1. Stephanie S. Turner, “The Place of Cryptids in Taxonomic Debates,” in Anthropology and Cryptozoology: Exploring Encounters with Mysterious Creatures, ed. Samantha Hurn (London: Routledge, 2017), 20.
2. Cryptozoological narratives also thread through other media forms, including recent novels, films, and video games. Some popular films that rely on the trope of the cryptid over the past few decades include Anaconda (Luis Llosa, 1997), The Mothman Prophecies (Mark Pellington, 2002), The Descent (Neil Marshall, 2005), Pirates of the Caribbean: Dead Man’s Chest (Gore Verbinski, 2006), The Shape of Water (Guillermo del Toro, 2017), and The Meg (Jon Turteltaub, 2018).

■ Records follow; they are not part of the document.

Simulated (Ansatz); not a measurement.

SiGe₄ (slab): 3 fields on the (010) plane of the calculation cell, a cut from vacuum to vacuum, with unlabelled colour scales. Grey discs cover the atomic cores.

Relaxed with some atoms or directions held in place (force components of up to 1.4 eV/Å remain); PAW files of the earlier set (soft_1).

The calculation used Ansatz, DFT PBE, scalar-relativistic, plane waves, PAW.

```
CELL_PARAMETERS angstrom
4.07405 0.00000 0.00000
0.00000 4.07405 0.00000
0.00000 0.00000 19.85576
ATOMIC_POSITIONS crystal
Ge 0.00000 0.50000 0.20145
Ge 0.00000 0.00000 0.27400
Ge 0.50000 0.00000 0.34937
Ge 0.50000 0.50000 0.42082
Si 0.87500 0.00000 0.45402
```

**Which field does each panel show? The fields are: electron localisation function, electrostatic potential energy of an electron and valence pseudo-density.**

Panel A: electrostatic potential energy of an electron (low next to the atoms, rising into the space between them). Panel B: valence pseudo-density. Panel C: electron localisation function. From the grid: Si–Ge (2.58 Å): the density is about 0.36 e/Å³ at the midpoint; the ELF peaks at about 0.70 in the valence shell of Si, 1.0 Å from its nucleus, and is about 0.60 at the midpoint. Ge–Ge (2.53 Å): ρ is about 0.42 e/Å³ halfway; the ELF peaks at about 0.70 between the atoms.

3. The fascination with mythical beasts dates back to prehistory, as with many ancient mythologies across different cultures. Contemporary depictions of cryptids also have strong roots in the medieval bestiary phenomenon. More modern iterations include countless different types of stories, from folktales and fairy tales, circus sideshows, magazines, and video games, to name just a few. Like Lost Tapes, many representations from the modern era often rely on amalgamating extant animals to depict their creatures of myth, as with the monster movies in the 1930s through to the 1950s and onward that used scaled-up versions of iguanas, spiders, ants, etc. (think of The Lost World [Irwin Allen, 1960]), or as with P. T. Barnum’s infamous Feejee Mermaid hoax, a creature on sideshow display in the mid-nineteenth century that was made up of a horrifying composite of fish and monkey. A similar thread of fascination with mythic monsters can be traced across the long legacy of Ripley’s Believe It or Not! multimedia phenomenon, established in 1918, which to this day makes regular blog posts about supposed cryptid sightings, prompting discussions on both their website and their YouTube channel, which similarly relies upon this tradition of animal references.
4. Examples of horror/science fiction films from the 1950s that revolved around Bigfoot/Yeti include Man Beast (Jerry Warren, 1956), The Snow Creature (W. Lee Wilder, 1954), and the Hammer horror film The Abominable Snowman (Val Guest, 1957). A flurry of Bigfoot films also appeared in the 1970s with The Legend of Boggy Creek (Charles B. Pierce, 1972), The Legend of Bigfoot (Harry Winer, 1976), Sasquatch, the Legend of Bigfoot (Ed Ragozzino, 1976), and Creature from Black Lake (Joy N. Houck Jr., 1976), to name a few. Animated films since the 2000s in particular have popularized a more family-friendly Bigfoot/Yeti figure, including Monsters, Inc. (Pete Docter, 2001) Hotel Transylvania (Genndy Tartakovsky, 2012), Smallfoot (Karey Kirkpatrick, 2018), Missing Link (Chris Butler, 2019), and Abominable (Jill Culton, 2019).
5. Peter Dendle, “Cryptozoology in the Medieval and Modern Worlds,” Folklore 117.2 (August 2006): 198.